Introduction
Philip Roth American Pastoral
Awards: Pulitzer Prize for American Pastoral
(Full name Philip Milton Roth) Born in 1933, Roth is an American novelist, short story writer, essayist, critic, autobiographer, and memoirist.
For further information on Roth's life and career, see CLC, Volumes 1, 2, 3, 4, 6, 9, 15, 22, 31, 47, 66, and 86.
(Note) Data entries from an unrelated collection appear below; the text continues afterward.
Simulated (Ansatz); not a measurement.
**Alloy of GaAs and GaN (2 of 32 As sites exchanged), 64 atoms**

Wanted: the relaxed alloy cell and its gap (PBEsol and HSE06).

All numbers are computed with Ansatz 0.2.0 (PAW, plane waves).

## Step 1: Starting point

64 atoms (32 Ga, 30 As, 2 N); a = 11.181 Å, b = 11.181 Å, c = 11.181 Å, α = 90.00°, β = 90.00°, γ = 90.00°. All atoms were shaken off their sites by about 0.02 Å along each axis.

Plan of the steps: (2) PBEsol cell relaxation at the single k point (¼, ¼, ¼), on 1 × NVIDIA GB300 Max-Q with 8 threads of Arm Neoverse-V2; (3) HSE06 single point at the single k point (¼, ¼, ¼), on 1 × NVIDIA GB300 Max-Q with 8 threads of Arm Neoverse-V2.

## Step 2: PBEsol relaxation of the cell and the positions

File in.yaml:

American Pastoral (1997) recounts the life story of Seymour "Swede" Levov, as remembered by Roth's alter ego and frequent protagonist, novelist Nathan Zuckerman. Zuckerman learns more about the life of his schoolmate Seymour Levov, a Jewish, blond-haired, blue-eyed, high school sports hero at their 46th reunion, through Levov's brother, Jerry. Seymour has passed away, a startling revelation to Zuckerman. Levov was a Newark, New Jersey neigborhood idol, blessed with good looks and popularity. He inherited his father's glove manufacturing business, became very successful, married an Irish Catholic girl—Miss New Jersey of 1949—and purchased a stone manor in the country. His idyllic and tranquil world is shattered when his daughter, Merry, in conjunction with a radical group, the Weathermen, sets off a bomb that kills a doctor in the neighborhood post office. Merry becomes a fugitive, is raped, destitute, and eventually involved in three other bombing deaths. She becomes a member of the Jain, a fanatical Hindu sect with extremist ideas. She does not bathe, in efforts to protect the water, and rarely eats, in order to preserve plant and animal life. When Seymour finds his daughter five years after her disappearance, he is shocked and outraged; later, at his reunion, he learns that she is dead. Divided into three sections entitled "Paradise Remembered," "The Fall," and "Paradise Lost," American Pastoral examines many themes. Philip Hensher writes: "Like many of [Roth's] books, it examines love, and the rejection of love; in taking on a terrorist who rejects the love of her family, and the love of the country which nurtured her, he has found an ideal, satisfying subject for his recurrent obsession."
The novel initially received mixed reviews. Commentators panned long, drawn out passages in the book, such as the extensive detailing of glove manufacturing processes. Other critics raved, among them Donna Rifkind, who asserted that American Pastoral is "… possibly the finest work of [Roth's] career." Lauded for its satirical commentary on American society, the book was also revered for its sensitively drawn characters, its epic qualities, and its examination of "the failures of American idealism in public life," according to Sarah J. Fodor. Many critics noted similarities between American Pastoral and the biblical story of Job. Reviewers concurred that Roth is a master of providing descriptive, detailed prose, but felt that his nostalgic chronicle of American history from the 1940s to the 1970s was strained and occasionally heavy-handed. Despite these shortcomings, critics noted Roth's skill at capturing detail and his depth of characterization. Michiko Kakutani observed "[American Pastoral] is one of Mr. Roth's most powerful novels ever, a big, rough-hewn work built on a grand design, a book that is as moving, generous and ambitious as his last novel, Sabbath's Theater (1995), was sour, solipsistic and narrow…. Roth uses his sharp, reportorial eye not to satirize his characters but to flesh them out from within."